CIX launches carbon spot trading platform

Singapore-based carbon exchange Climate Impact X (CIX) has launched its Nasdaq-powered spot trading platform CIX Exchange, which allows users to efficiently discover market-driven prices, compare individual projects and trade standard contracts.

To address industry calls for greater transparency and price certainty, CIX said it has introduced the first daily on-exchange liquidity window in the voluntary carbon market with firm bids and offers.

The dedicated 30-minute pricing session pools all-day liquidity from Asia, Europe and Middle East to help sharpen benchmark prices and improve order depth for spot nature-based credits.

The first trades were executed by Chevron International Trading, CICC Commodity Trading, Engie Energy Marketing Singapore and Standard Chartered.

Other supporters that participated include Carbon Growth Partners, DBS Bank, Hana Securities, RWE Supply & Trading, South Pole, Viridios Capital and Vitol Asia.

CIX Exchange currently lists 34 single nature-based projects which have been verified by Verra and curated from around the world.

These projects support reducing emissions from deforestation and forest degradation, improved forest management, and afforestation, reforestation and revegetation. This includes the 11 projects that are eligible for delivery into Nature X.

The company also launched a new clearing and settlement service for privately negotiated transactions, CIX Clear, that it says will enhance the accessibility and scalability of carbon markets by reducing onboarding friction and counterparty risk when establishing bilateral trade relationships.

Mikkel Larsen, the company’s CEO, said, “The launch of our spot exchange completes the build of our core venues, which have been customised for the widest range of end-user, investor and intermediary needs.”

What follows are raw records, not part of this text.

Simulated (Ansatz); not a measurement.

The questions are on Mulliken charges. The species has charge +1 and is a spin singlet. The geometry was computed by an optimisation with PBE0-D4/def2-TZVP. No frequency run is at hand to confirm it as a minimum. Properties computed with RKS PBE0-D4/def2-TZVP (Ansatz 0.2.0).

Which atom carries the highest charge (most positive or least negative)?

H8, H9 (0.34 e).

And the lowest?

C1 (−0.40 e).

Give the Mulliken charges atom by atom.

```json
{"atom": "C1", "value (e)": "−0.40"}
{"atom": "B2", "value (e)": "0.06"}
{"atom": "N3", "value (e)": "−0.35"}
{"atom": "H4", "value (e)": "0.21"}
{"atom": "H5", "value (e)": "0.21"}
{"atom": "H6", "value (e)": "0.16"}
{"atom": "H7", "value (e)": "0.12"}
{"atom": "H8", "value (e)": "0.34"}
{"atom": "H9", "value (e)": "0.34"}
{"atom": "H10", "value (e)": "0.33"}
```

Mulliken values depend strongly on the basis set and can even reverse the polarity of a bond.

Singapore is trying to leverage its status as a business hub in Asia to be the main carbon trading platform in the region.

By winning enough liquidity from international carbon traders, it hopes to become a global price setter for carbon credits and lay the groundwork for an eventual futures market.

CIX, a joint venture among Singapore Exchange, state investor Temasek and banks DBS and Standard Chartered, said the initial price established for its physical carbon credits was $5.36 per tonne.

This is about four times that for a similar nature-based contract at CBL, the world’s leading carbon exchange.

Voluntary carbon trading is a system that directs financing to climate-related projects. In buying carbon credits — certificates that represent quantities of greenhouse gases kept out of the air or removed from it — companies can offset their own emissions. The credits come from projects around the world that protect and support nature.